Memory dependence prediction is a technique, employed by high-performance out-of-order execution microprocessors that execute memory access operations (loads and stores) out of program order, to predict true dependencies between loads and stores at instruction execution time. With the predicted dependence information, the processor can then decide to speculatively execute certain loads and stores out of order, while preventing other loads and stores from executing out-of-order (keeping them in-order). Later in the pipeline, memory disambiguation techniques are used to determine if the loads and stores were correctly executed and, if not, to recover.
By using the memory dependence predictor to keep most dependent loads and stores in order, the processor gains the benefits of aggressive out-of-order load/store execution but avoids many of the memory dependence violations that occur when loads and stores were incorrectly executed. This increases performance because it reduces the number of pipeline flushes that are required to recover from these memory dependence violations. See the memory disambiguation article for more information on memory dependencies, memory dependence violations, and recovery.
In general, memory dependence prediction predicts whether two memory operations are dependent, that is, if they interact by accessing the same memory location. Besides using store to load (RAW or true) memory dependence prediction for the out-of-order scheduling of loads and stores, other applications of memory dependence prediction have been proposed. See for example.[1]
Memory dependence prediction is an optimization on top of memory dependency speculation. Sequential execution semantics imply that stores and loads appear to execute in the order specified by the program. However, as with out-of-order execution of other instructions, it may be possible to execute two memory operations in a different order from that implied by the program. This is possible when the two operations are independent. In memory dependence speculation a load may be allowed to execute before a store that precedes it. Speculation succeeds when the load is independent of the store, that is, when the two instructions access different memory locations. Speculation fails when the load is dependent upon the store, that is, when the two accesses overlap in memory. In the first, modern out-of-order designs, memory speculation was not used as its benefits were limited. Αs the scope of the out-of-order execution increased over few tens of instructions, naive memory dependence speculation was used. In naive memory dependence speculation,[2] a load is allowed to bypass any preceding store. As with any form of speculation, it is important to weight the benefits of correct speculation against the penalty paid on incorrect speculation. As the scope of out-of-order execution increases further into several tens of instructions, the performance benefits of naive speculation decrease. To retain the benefits of aggressive memory dependence speculation while avoiding the costs of mispeculation several predictors have been proposed.

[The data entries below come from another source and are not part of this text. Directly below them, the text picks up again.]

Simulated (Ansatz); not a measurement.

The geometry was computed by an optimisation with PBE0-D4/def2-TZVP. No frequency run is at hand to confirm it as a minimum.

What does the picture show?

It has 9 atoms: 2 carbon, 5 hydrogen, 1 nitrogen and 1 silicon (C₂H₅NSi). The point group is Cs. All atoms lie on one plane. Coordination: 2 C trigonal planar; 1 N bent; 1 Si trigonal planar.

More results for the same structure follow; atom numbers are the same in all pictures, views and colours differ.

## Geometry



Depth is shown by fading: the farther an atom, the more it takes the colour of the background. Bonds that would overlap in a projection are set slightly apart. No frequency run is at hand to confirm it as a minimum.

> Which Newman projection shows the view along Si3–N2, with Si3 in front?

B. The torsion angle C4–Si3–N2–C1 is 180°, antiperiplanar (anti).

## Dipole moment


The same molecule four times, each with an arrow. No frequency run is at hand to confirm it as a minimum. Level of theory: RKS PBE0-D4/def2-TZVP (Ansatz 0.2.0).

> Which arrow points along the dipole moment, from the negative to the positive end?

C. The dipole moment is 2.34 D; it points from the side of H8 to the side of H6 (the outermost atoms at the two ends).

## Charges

Selective memory dependence prediction[2][3] stalls specific loads until it is certain that no violation may occur. It does not explicitly predict dependencies. This predictor may delay loads longer than necessary and hence result in suboptimal performance. In fact, in some cases it performs worse than naively speculating all loads as early as possible. This is because often its faster to mispeculate and recover than to wait for all preceding stores to execute. Exact memory dependence prediction was developed at the University of Wisconsin–Madison. Specifically, Dynamic Speculation and Synchronization[2][3] delays loads only as long as it is necessary by predicting the exact store a load should wait for. This predictor predicts exact dependences (store and load pair). The synonym predictor[1] groups together all dependences that share a common load or store instruction. The store sets[4] predictor represents multiple potential dependences efficiently by grouping together all possible stores a load may depend upon. The store barrier[5] predictor treats certain store instructions as barriers. That is, all subsequent load or store operations are not allowed to bypass the specific store. The store barrier predictor does not explicitly predict dependencies. This predictor may unnecessarily delay subsequent, yet independent loads. Memory dependence prediction has other applications beyond the scheduling of loads and stores. For example, speculative memory cloaking[1] and speculative memory bypassing[1] use memory dependence prediction to streamline the communication of values through memory.